There’s nothing like an ad that tugs at the heart strings to make you feel 100% inadequate about your own Christmas. I know that everyone looks forward to them and that they’ve become a ‘thing’, but really, don’t they stir up emotions that are very complicated?

I think us Brits don’t do heart-on-the-sleeve thing terribly well. Faced with an ad that pings at all those feelings we manage to avoid facing every day, it’s easy to be quite frightened of how we can be stirred. Which then can lead to a whole other set of emotions around Christmas.

There are very few of us who can put our hands up to a perfect Christmas. Thanks to the ‘magic’ of movies and TV, the ideal Christmas is a snowy backdrop, a roaring fire, happy children, some poor old mum slaving away (gladly, of course) in the kitchen to bring out the most important meal of the year, and of course, mountains of perfectly wrapped gifts under a giant pine tree.

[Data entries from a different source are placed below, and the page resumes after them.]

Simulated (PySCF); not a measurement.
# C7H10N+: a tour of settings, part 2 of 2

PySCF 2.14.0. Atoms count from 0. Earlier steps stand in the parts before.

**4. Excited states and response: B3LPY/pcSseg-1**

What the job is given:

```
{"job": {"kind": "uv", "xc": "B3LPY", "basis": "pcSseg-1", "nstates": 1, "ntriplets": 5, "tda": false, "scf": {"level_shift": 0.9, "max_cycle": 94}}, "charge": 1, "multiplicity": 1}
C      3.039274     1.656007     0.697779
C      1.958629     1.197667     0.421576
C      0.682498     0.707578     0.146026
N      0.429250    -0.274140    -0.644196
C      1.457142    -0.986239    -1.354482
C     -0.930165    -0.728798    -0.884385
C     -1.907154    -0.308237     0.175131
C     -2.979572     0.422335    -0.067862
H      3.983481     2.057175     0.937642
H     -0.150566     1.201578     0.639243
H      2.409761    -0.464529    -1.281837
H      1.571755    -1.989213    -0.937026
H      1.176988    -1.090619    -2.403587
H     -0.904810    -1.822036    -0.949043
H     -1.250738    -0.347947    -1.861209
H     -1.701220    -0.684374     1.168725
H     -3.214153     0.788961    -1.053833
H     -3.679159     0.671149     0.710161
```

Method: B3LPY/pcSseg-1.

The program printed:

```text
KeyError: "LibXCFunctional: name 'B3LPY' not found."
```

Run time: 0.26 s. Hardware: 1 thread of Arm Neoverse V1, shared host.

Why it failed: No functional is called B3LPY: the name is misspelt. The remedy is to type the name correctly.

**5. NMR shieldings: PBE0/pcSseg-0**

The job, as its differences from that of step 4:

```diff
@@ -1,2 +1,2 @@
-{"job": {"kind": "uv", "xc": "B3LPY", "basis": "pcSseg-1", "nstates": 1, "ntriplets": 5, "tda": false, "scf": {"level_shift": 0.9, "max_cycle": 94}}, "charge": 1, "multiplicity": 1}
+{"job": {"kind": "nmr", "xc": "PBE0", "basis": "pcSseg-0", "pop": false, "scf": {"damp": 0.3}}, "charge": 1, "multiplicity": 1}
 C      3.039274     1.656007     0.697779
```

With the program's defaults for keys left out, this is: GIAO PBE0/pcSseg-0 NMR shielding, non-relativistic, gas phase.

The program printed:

The pressure for this one day of the year to be the salve that cures all ills is too much. Christmas is a truly miserable and unhappy time for many – those film families don’t exist in real life, we have to accept what we have, warts and all. And, the melting pot for all the emotions around it begins to bubble with the Christmas ads.

Christmas intensifies loneliness – you can be in the heart of all of it and still feel alone. It’s really okay to put your hand up and say, Christmas is a bit shit. Once you’ve said it out loud, it seems a more reasonable expectation that your family will inevitably all argue, that the kids will be up half the night in a frenzy of anticipation and spend most of the actual day crying from exhaustion. It’s completely fine not to be Heston Blumethal for the day, to resent having a house full of relatives and to be significantly underwhelmed at your gifts.

You absolutely won’t be the only one to feel that you’re the one person in the world not loving it. Many people have nobody and somehow have to get through the day imagining a different life. But it’s one day. One day only. All this turmoil for one day.

So, I’m just saying that those Christmas ads aren’t about real families and real situations, or even real life. The ads make you see what you think you don’t have – no wonder everyone cries. I’ll also point out that in reality, penguins might look cute but they really, really smell. And are incontinent. It’s better maybe to look at what you really have, know it for what it is, work around it for one day only and switch the TV off every time the John Lewis ad comes on.